Section 1: Tranquillo molto lento sostenuto
Section 2: Allegro con spirito
Section 3: Scherzo: Dance of Satyrs
Section 4: Fanfare: Allegretto con moto
Section 5: Molto lento, sostenuto e rubato
Section 6: Allegro molto e con fuoco
The Pagan Symphony is a case in point. Here Bantock’s dream is of classical antiquity. According to his daughter, Myrrha, he began work on the symphony in 1923. The published orchestral score, however, firmly attaches the date 3 September 1927 (and the place, Paris) to the first bar, and 20 June 1928 to the last, some 1,046 bars later. It may well be that the initial sketches were made at the earlier date, but it is clear that the final details and orchestration belong to 1927/28. As with the Hebridean Symphony (1913) and the Celtic Symphony (1940), the Pagan Symphony is cast in one continuous movement which falls into a number of sections which provide the element of contrast that is characteristic of the separate movements of traditional symphonic form.

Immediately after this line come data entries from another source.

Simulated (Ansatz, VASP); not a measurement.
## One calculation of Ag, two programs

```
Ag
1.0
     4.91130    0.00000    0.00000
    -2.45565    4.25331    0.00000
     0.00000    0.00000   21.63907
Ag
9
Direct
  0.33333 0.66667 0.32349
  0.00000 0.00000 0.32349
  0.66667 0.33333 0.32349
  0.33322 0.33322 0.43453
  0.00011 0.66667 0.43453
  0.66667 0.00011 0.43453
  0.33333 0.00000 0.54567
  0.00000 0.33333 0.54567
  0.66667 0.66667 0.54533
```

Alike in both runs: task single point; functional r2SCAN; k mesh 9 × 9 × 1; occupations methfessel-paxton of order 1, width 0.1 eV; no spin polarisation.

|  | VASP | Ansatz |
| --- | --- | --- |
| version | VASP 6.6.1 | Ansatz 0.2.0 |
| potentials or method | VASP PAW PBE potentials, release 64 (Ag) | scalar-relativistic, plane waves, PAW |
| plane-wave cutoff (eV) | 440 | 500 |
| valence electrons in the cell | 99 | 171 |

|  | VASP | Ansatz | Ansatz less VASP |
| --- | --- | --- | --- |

As a classical scholar Bantock was able to preface his symphony with a suitable Latin motto: ‘Et ego in Arcadia vixit’ (‘I too lived in Arcadia’). But although he provided several pointers to the general ‘meaning’ of the work, he remained silent about the fine detail. One programme note, presumably by Bantock (or at least sanctioned by him), makes reference to the second book of Horace’s Odes and the opening of Ode XIX:
Bacchus I have seen on far-off rocks—if posterity will believe me—teaching his songs divine to the listening Nymphs and to the goat-footed Satyrs with their pointed ears.
The note continues:
The music may be described as a vision of the past, when the Greek god Dionysus (Bacchus) was worshipped as the bestower of happiness and plenty, the lover of truth and beauty, the victor over the powers of evil.
Immortal Aphrodite of the broidered throne appears for a brief moment as the goddess of Love, to remind the world of her supreme power and glorious beauty.
Beyond this, interpretation must be left to the imagination of the listener—always bearing in mind that music, however descriptive, also develops according to its own laws and therefore without any precise reference to any ‘programme’ that may be on offer.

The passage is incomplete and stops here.